When I argue for kindness, caring and cooperation through my facebook posts, I sometimes get such comments from posters who say things like "we are just naturally selfish as human beings". It's such nonsense and flies in the face of reality. I often feel these people say these things and use these arguments in order to justify their own personal meanness and selfishness, which in reality, they know are wrong.
The fact is that our kindly, social cooperative actions give the lie to those who argue, as do these posters and as did the philosopher Hobbes, that we are solely motivated by fear and that we live in a perpetual state of war with all others Bellum omnium in omnes.
In fact we are on the whole (though not always and not all of us), kindly, caring, giving, caring, social and cooperative and that is how we as individuals and our human social communities survive and thrive. Yes, reality is complicated with not all of us doing this all the time, and many acting destructively, acting in unkind and uncaring, destructive ways at times, notably with a large potential, from many people, to be destructive and unkind to those outside of our home groups.
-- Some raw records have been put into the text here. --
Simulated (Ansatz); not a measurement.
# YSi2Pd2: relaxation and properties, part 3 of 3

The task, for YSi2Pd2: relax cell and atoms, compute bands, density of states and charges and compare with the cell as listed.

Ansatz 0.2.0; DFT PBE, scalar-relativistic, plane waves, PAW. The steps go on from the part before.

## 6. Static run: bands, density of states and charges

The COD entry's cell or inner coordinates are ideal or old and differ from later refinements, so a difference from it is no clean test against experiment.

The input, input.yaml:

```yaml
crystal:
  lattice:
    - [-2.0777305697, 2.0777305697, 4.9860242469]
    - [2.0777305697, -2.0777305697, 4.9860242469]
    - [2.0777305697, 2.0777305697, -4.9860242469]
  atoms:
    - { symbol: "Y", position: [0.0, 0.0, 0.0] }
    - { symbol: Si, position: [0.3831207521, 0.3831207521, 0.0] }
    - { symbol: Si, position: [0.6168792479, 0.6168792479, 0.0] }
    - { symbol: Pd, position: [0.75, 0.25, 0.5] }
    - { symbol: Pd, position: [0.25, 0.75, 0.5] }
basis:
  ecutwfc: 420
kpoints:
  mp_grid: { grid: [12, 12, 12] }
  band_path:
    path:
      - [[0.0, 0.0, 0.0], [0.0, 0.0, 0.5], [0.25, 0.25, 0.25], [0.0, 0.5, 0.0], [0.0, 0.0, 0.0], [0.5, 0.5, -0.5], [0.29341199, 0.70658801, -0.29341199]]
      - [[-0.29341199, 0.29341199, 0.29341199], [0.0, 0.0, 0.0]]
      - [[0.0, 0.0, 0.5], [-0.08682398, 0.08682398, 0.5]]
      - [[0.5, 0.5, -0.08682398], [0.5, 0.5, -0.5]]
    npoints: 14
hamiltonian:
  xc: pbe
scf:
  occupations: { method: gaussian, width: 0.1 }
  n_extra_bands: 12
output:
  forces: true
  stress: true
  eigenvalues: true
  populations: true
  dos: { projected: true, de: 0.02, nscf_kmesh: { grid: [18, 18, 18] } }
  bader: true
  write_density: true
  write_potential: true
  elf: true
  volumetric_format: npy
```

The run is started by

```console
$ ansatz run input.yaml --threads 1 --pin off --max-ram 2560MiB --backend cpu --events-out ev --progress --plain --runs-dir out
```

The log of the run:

Nevertheless, as Humanists, for those of us wishing to live a Humanist life, as set out in the core principles put forward in the Living Humanism guides, our concern is for the well-being of all. And it is for us to act with kindness, cooperatively and caringly to all people, all others, in support of their well-being and happiness and our own well-being and happiness too, and in support of our Humanist desire to reduce and prevent pain and suffering for ourselves and for all others.